When Rutherford B. Hayes withdrew federal troops from the South in 1877, Reconstruction ended in practice as well as in name. The federal government stopped enforcing laws, leaving Black citizens unprotected. State governments took action. They wanted to ensure white control stayed in place. Gains from Reconstruction now met organized resistance supported by the law.

Redeemer Democrats took control and changed state systems. Their goal was to prevent Black political influence from returning. In 1883, courts strengthened this change. The Supreme Court struck down important sections of the Civil Rights Act of 1875. It ruled that Congress cannot regulate discrimination by private individuals. This decision showed that federal authorities wouldn't step in to ensure equal access. As a result, state legislatures began to expand segregation laws. Political exclusion was no longer maintained only through intimidation; it was protected by statutes, court rulings, and local officials who enforced the rules unevenly.

A black and white photograph shows a group of Black men, women, and children displaced on a narrow strip of dry land surrounded by vast floodwaters. They are huddled together with their meager belongings, including cooking pots, bundles of bedding, and clothes draped over low wooden poles.
A group of Exodusters

Violence also intensified after federal troops left the region. White supremacist groups acted without fear of punishment, and local authorities often did not protect Black communities. Some African Americans left the South during the Exoduster movement. They sought safety and opportunity in Western states, especially Kansas. The Great Exodus of 1879 saw many Black families looking for safety, believing that moving to the West would help them escape violence and political repression.

At the same time, economic control tightened through sharecropping. Sharecropping was a system where a farmer, often a black farmer, worked a plot of land owned by someone else in exchange for giving the owner of the land a large share of the harvest. Sharecropping was advertised as a way to gain independence, but it actually trapped families on land they didn't own. Most families ended up in a cycle of debt they couldn't escape because they had to borrow money for seeds and tools, usually from the landowner. Plantation stores used the lien system to charge very high interest on these supplies, leaving many farmers with no money at the end of the season. This debt made it impossible for families to move away, save money, or buy their own land.

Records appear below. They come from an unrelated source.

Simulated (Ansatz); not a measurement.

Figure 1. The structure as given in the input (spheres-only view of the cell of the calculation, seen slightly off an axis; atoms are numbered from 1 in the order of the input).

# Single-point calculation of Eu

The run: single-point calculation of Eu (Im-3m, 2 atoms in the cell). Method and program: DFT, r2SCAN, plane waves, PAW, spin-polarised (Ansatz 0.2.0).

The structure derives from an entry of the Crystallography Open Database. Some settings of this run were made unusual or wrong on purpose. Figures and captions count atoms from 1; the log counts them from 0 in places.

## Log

A black and white photograph shows numerous people scattered across a vast field picking cotton under a bright sky. In the foreground, several large, bulging sacks filled with cotton rest on the ground, while a man on horseback observes the workers from the left side of the frame.
African Americans picking cotton

Southern state governments also began rewriting their constitutions to formalize political exclusion. These changes embedded voter suppression into state law and made it far harder to challenge. Mississippi's 1890 constitution set a standard. It included poll taxes, literacy tests, and grandfather clauses in state law. Black voter registration fell quickly within a few years.

By the end of the post-Reconstruction era, political suppression, economic dependence, and legalized segregation shaped daily life. What had begun as backlash during Reconstruction became a codified system of control. These changes set the stage for the strict Jim Crow laws that would soon take over the South.